The authors in [2] introduced a hierarchical vision transformer (SWIN) architecture that processes images through shifted windows, effectively capturing both local and global contextual information. In computer vision, this design generally allows efficient handling of high-resolution images and has been applied to various tasks, including image classification and object detection. Despite its robust performance, this architecture is still computationally intensive and does not inherently account for the specific needs of CVD individuals, as it lacks mechanisms for personalized color adjustments.

==== Personalized CVD-GAN ====

To cater to the diverse needs of the CVD population, the Personalized CVD-GAN [3] was developed. This model generates images that are not only CVD-friendly but also tailored to individual degrees of color vision deficiency. By disentangling color representations using a unique triple-latent structure in their method, continuous personalization was possible to adjust images according to specific CVD severities. While effective, this approach is computationally demanding, making it less practical for real-time applications. In our experiment, it took around 18 days for one epoch (or one iteration over the entire dataset).

Thus, existing methods either lack personalization or are too resource-intensive for widespread use.

== Methods ==
We aim to find effective and efficient ways to recolor images for people with CVD with the personalization of different severity levels. We start by exploring existing methods and identifying opportunities for improvement. Since mathematical-based approaches provide a solid foundation and are well-documented, we began our experiments by testing these methods, as described in the background. We later extended our exploration to deep learning based methods.

=== Mathematical based ===
We explored four main methods, building on the foundational work discussed in the background section.

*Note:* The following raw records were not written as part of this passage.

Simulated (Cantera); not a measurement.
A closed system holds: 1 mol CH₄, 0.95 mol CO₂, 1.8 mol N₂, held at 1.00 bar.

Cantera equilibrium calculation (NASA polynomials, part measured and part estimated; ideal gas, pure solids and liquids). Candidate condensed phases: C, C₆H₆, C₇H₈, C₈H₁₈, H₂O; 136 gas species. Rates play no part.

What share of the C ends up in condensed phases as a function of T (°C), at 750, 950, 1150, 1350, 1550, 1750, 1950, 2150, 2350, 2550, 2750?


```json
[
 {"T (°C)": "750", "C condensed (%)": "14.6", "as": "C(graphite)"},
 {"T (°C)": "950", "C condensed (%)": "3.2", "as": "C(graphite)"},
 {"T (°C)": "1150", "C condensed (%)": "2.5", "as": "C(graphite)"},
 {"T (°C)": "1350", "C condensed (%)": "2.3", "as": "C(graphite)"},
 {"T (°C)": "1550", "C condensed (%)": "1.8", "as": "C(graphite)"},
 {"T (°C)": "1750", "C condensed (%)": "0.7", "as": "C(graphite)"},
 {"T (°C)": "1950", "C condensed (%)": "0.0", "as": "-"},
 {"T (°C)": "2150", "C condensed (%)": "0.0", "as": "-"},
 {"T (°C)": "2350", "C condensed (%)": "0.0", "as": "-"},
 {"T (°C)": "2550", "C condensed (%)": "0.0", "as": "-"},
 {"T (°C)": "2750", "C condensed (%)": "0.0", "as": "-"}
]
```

==== Method 1: Daltonization as a Baseline ====
We started with the relatively intuitive Daltonization method, where we adjusted the colors in an image to compensate for color vision deficiencies by simulating how the colors appear to individuals with CVD. This involves computing the difference between the original and simulated color perception in the LMS (Long, Medium, Short wavelength) color space. The calculated error is then corrected and mapped back to the RGB space using a transformation matrix, resulting in a recolored image that enhances color differentiation for viewers with CVD.

The simulation of CVDs relies on the physiology of human vision, particularly the responses of the Long (L), Medium (M), and Short (S) wavelength-sensitive cones in the retina. The LMS color space is derived from the spectral sensitivities of these cones, making it an ideal framework for modeling human color perception.

To simulate CVD, we first transformed colors in RGB color space into the LMS color space using the following linear transformation matrix based on Stockman and Sharpe’s cone fundamentals:
<math display="block">
T_{\text{RGB-to-LMS}} = \begin{bmatrix}
0.3904725 & 0.54990437 & 0.00890159 \\
0.07092586 & 0.96310739 & 0.00135809 \\
0.02314268 & 0.12801221 & 0.93605194
\end{bmatrix}
</math>

For individuals with CVD, the missing cone’s response is replaced by a weighted combination of the remaining two cones. This approach, introduced by Brettel, Viénot, and Mollon (1997) [7], uses specific coefficients derived from cone sensitivities. For example, in protanopia (L-cone deficiency), the L-cone response is approximated using the M- and S-cone responses as:
<math display="block">
L_{\text{simulated}} = 0 \cdot L + 0.90822864 \cdot M + 0.008192 \cdot S
</math>

For deuteranopia (M-cone deficiency), the M-cone is replaced as:
<math display="block">
M_{\text{simulated}} = 1.10104433 \cdot L + 0 \cdot M - 0.00901975 \cdot S
</math>

For tritanopia (S-cone deficiency), the S-cone is replaced as:
<math display="block">
S_{\text{simulated}} = -0.15773032 \cdot L + 1.19465634 \cdot M + 0 \cdot S
</math>

These transformations allow accurate simulation of the perceptual experience of individuals with CVD. (The numbers are derived from [5]).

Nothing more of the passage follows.